Billionaire Bill Ackman Considered Investing in U.K.’s Tesco (Bloomberg)
Billionaire activist investor Bill Ackman considered investing in British retailer Tesco Plc (TSCO), which has announced a series of cost cuts to reverse a slide in profit. Ackman decided against investing in Britain’s largest grocer, citing “difficulties with retail” in the past and amid current “structural changes” in the business, he told Bloomberg TV’s Francine Lacqua and Guy Johnson in London today. Ackman’s investment in U.S. retailer JC Penney Co. (JCP) cost Pershing Square Capital Management $473 million in 2013.
Myriad, Dymon Hedge Funds Said to Return About 20% in 2014 (Bloomberg)
Alibaba, China yuan stocks and currency trades brought it home for Asian hedge funds in 2014. Trades related to the linkage of the Shanghai and Hong Kong stock exchanges drove a 35 percent gain in the $942 million Segantii Asia-Pacific Equity Multi-Strategy Fund, according to an investor newsletter. The $3.5 billion Dymon Asia Macro Fund returned an estimated 19 percent on currency trades including the yuan and yen, said a person with knowledge of the matter. The more than $3.5 billion Myriad Opportunities Master Fund was up 20 percent last year, gaining from a pre-initial public offering investment in Alibaba Group Holding Ltd. (BABA), said two people with knowledge of the matter who asked not to be identified as the information is private.
Rothschild Hires Arden’s Riaz, Marzigliano for Hedge Funds (Bloomberg)
Rothschild Group hired Shakil Riaz and his long-time colleague Anthony Marzigliano to help bolster hedge fund offerings to clients of its U.S. asset-management operation. Riaz, 62, will be head of U.S. alternative portfolio management and global chief investment officer, and Marzigliano, 46, will be a managing director, Rothschild said today in a statement. Both are joining in New York from Arden Asset Management, and their appointments are effective in April, according to the statement. Rothschild will count on the pair to expand in the business of alternative products for both institutional and retail clients. They worked together since 1995 and joined Arden from JPMorgan Chase & Co. (JPM) in 2009 when the bank turned to the firm to oversee $1.1 billion in hedge fund investments that it made with its own money. Riaz had run hedge-fund holdings for the bank since they were started in 1995.

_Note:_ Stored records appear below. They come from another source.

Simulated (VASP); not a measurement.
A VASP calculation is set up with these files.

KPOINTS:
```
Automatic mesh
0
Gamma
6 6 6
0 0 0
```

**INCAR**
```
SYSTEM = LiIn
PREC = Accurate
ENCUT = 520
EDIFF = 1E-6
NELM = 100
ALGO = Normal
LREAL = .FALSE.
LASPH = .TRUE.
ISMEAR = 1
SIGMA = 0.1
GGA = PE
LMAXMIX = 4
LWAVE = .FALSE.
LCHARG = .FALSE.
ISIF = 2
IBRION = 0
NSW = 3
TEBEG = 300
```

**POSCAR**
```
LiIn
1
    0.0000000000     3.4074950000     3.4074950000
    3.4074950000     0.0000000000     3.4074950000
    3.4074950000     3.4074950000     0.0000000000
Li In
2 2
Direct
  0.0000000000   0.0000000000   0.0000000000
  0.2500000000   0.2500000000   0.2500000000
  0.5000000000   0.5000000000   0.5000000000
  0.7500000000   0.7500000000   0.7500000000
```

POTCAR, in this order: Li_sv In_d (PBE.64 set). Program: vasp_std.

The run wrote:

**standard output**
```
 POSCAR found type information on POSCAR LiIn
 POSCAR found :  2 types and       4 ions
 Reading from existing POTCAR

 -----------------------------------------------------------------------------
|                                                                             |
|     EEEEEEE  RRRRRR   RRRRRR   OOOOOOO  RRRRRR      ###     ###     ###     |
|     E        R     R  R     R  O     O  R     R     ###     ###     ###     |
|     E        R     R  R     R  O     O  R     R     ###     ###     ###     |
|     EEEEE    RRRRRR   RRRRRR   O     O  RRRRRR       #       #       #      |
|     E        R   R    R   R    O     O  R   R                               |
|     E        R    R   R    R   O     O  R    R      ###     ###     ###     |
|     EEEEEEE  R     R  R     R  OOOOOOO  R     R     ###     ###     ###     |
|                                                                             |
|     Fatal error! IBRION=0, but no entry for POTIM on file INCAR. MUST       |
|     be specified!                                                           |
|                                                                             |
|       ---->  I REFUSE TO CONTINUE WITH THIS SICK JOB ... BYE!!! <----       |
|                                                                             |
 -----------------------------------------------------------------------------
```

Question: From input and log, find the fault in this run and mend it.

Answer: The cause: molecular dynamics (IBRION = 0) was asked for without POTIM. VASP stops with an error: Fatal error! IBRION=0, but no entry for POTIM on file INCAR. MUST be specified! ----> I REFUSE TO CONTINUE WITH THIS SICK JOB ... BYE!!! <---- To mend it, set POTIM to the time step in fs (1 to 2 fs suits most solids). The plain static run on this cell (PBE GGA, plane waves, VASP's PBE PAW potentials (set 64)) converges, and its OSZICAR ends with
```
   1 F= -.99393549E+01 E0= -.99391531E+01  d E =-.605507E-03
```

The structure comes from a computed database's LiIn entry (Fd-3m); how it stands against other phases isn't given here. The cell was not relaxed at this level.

This Investment Strategy Doesn’t Work in a Zero-rate World (CNBC)
Michael Elfers, founder of Irvington Capital, For the past several decades, the traditional 60 percent stock, 40 percent bond allocation has dominated the investment industry. But since 2000, interest rates have declined to historic lows at or near zero percent. While this has given bond returns an historic tailwind, it begs the question: Have bonds become an unproductive portfolio-allocation tool?
Shortly after I entered the investment industry in 1980, inflation had risen to double-digit levels. Fed Chairman Paul Volker made a decision to attack this problem by raising interest rates to record levels. From the 20-percent peak in 1982, the Fed-funds rate has declined to zero, creating the greatest bond bull market in history.
Former SAC Executive Raises About $1 Billion For New Hedge-Fund Firm (Wall Street Journal)
Former SAC Capital Advisors LP chief operating officer Solomon “Sol” Kumin is close to lift off with the launch of a roughly $1 billion hedge fund. Mr. Kumin’s Folger Hill Asset Management LLC has raised about $1 billion as it looks to start trading in March, a person familiar with the firm said. His new employees include Lisa Baroni, a former U.S. Attorney who helped prosecute the Bernard Madoff Ponzi scheme. Ms. Baroni will head compliance for the new firm. As The Wall Street Journal first reported last summer, Mr. Kumin’s new stock-focused firm secured a $400 million investment from Leucadia National Corp. in exchange for a near-50% ownership stake in the new firm. Folger Hill is named after a lookout point on the Massachusetts island of Nantucket, where Mr. Kumin’s family spends vacations.
Computer-Driven Hedge Funds End Three-Year Losing Streak (Wall Street Journal)
A little-known but long-established London hedge fund showed a clean pair of heels to peers last year, ratcheting up a gain of almost 70% as funds of its style staged a comeback in Europe. Mulvaney Capital Management’s Global Markets fund, which gained 67.4%, was the standout performer in Europe in a year when a tumbling oil price and sinking bond yields provided money-making trades for only a handful of star performers in broadly lackluster year for European hedge fund managers. Mulvaney, set up in 1999 by Paul Mulvaney, a former Merrill Lynch options trader with a background in computer science, belongs to the group of trend-following computer-driven hedge funds that gained more than 11% on average, ending a three-year losing streak.
Investors Cut Hedge Fund Bets in January (Reuters)
Investors’ interest in hedge funds fell in January as they pulled out more cash than they invested, data showed on Tuesday, part of an annual rejig of portfolios. The SS&C GlobeOp Capital Movement Index, which calculates monthly hedge fund subscriptions minus redemptions, fell 2.95 percent in January, the sharpest drop in a year. That compared with a rise of 0.39 percent in December. “In line with year-end portfolio rebalancing, January net capital flows were negative, with higher capital activity overall,” said Bill Stone, chairman and CEO of SS&C Technologies.